## The method

Suppose we have an ODE (with initial conditions) $x'\!\left(t\right)=f\!\left(x\!\left(t\right),t\right), \quad x\!\left(t_0\right)=C,$$\p{1}$ where $x$ is the unknown function, and $f$ is Lipschitz continuous in its first argument and continuous in its second argument. By Picard–Lindelöf theorem, we can seek the unique solution within $t\in\left[t_0-\varepsilon,t_0+\varepsilon\right]$.

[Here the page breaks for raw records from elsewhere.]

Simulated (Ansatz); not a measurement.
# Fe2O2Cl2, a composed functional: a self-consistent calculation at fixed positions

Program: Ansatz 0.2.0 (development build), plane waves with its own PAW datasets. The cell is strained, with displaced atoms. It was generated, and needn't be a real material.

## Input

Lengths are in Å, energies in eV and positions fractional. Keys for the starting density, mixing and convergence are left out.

Here, I propose the following method: we can write out a sequence of functions defined by $x_0\!\left(t\right)\coloneqq C,$$\p{2}$ $x_{n+1}\!\left(t\right)\coloneqq\int_{t_0}^tf\!\left(x_n\!\left(s\right),s\right)\,\mathrm ds+C$$\p{3}$ (the properties of $f$ guarantee that the integral is well-defined). Then, if the sequence $\left(x_n'\right)$ converges uniformly on $\left[t-\varepsilon,t+\varepsilon\right]$ (question: can this condition actually be proved?), then the sequence $\left(x_n\right)$ converges uniformly to a function $x$ on $\left[t-\varepsilon,t+\varepsilon\right]$, which is the unique solution to Equation 1.

## Proof

The proof is easy. Note from Equation 3 that $x_{n+1}'\!\left(t\right)=f\!\left(x_n\!\left(t\right),t\right).$ Then, take the limit $n\to\infty$. By the uniform convergence, we recovers Equation 1.

## An example

Suppose $f\!\left(x,t\right)\coloneqq x$ and $t_0\coloneqq0$, then $x_n\!\left(t\right)=C\sum_{j=0}^{n-1}\frac{t^j}{j!}.$ This is because $\int_0^tx_n\!\left(s\right)\,\mathrm ds+C=C\sum_{j=0}^{n-1}\frac{t^{j+1}}{j!\left(j+1\right)}+C=x_{n+1}\!\left(t\right).$ By taking the limit $n\to\infty$, we get $x\!\left(t\right)=C\mathrm e^t$, which means that the unique solution to $x'\!\left(t\right)=x\!\left(t\right)$ with initial condition $x\!\left(0\right)=C$ is $x\!\left(t\right)=C\mathrm e^t$, expectedly.

## Approximation

This method is good because integration is sometimes much easier than solving ODE. We can use integration to get functions that are close to the exact solution. A natural question to ask is how close $x_n$ is to the exact solution $x$.

If Equation 1 is defined on $\mathbb R^n$ (where we may define differences and infinitesimals), it is clear that $x_n-x$ is an infinitesimal of higher order than $\left(t-t_0\right)^n$.